GN Bureau | October 14, 2015
To meet the union budget estimates, all profit-making public-sector undertakings (PSU) have been asked to pay a minimum dividend of 30 per cent of post-tax profit for 2015-16. Earlier, only the upstream oil and gas PSUs were asked to pay 30 per cent dividend while minimum 20 per cent dividend was sought from other PSUs.
However, a final decision on how much dividend these companies pay would be taken by their respective boards.
The budgeted estimate for dividend from public-sector enterprises is Rs 36,174.14 crore - a 27.3 per cent jump from the revised estimates for 2014-15 PSU dividends of Rs 28,423.07 crore. This excludes state-owned banks and financial institutions.

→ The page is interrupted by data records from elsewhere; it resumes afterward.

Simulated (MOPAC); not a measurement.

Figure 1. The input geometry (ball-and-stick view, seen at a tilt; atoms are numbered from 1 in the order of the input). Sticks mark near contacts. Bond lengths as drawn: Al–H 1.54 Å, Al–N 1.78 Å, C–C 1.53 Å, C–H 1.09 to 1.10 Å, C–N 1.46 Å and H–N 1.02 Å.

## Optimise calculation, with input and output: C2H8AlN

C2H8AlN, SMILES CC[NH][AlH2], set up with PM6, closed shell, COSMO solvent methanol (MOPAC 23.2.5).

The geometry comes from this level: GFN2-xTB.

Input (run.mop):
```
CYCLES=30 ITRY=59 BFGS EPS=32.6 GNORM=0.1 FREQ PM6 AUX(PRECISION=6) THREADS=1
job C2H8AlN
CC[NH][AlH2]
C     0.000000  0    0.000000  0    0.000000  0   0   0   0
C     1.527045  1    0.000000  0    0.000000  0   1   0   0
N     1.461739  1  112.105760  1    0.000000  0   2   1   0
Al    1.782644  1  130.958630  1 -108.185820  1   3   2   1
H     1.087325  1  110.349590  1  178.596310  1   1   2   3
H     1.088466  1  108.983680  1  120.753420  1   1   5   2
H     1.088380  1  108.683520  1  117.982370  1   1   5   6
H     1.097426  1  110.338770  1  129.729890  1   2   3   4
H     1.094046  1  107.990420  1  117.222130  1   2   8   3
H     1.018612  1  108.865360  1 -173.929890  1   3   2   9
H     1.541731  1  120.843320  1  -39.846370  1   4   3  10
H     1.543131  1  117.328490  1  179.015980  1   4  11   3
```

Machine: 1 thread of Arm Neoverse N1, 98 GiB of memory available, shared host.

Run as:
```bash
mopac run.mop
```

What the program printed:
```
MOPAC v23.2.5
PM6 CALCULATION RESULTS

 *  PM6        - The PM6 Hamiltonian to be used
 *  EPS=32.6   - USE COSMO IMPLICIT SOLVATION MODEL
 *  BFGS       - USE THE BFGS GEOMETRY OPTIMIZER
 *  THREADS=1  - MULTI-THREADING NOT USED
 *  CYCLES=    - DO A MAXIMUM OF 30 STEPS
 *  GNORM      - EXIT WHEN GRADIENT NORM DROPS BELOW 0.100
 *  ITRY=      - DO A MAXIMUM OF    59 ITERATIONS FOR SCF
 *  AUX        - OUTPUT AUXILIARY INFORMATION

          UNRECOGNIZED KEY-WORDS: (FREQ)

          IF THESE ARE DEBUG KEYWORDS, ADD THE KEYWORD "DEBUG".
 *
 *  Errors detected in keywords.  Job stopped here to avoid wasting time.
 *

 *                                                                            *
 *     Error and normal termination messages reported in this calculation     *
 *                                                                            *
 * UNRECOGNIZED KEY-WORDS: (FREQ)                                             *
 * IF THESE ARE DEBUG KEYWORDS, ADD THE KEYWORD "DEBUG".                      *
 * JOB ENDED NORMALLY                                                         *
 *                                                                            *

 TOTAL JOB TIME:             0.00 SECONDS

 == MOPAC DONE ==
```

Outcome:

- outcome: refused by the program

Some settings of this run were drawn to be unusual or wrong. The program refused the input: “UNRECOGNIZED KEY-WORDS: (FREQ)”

The dividend target for the current year was set based on two points. One, de-control of diesel and petrol along with low commodity prices would lead to lower under-recovery burden for upstream oil and gas behemoths such as Oil and Natural Gas Corporation, Oil India, and GAIL. As a result, they would pay higher dividend than the past few years. Second, the budget planners anticipated asking other profitable PSUs for higher dividends as well.
Even if not all of these PSUs would be able to pay a 30 per cent dividend, the budget planners are confident that the steep jump notwithstanding, the FY16 dividend target will be met. For 2014-15, ONGC, Oil India and GAIL bore a combined under-recovery burden of close to Rs 43,000 crore, while for 2013-14, they bore around Rs 67,000 crore.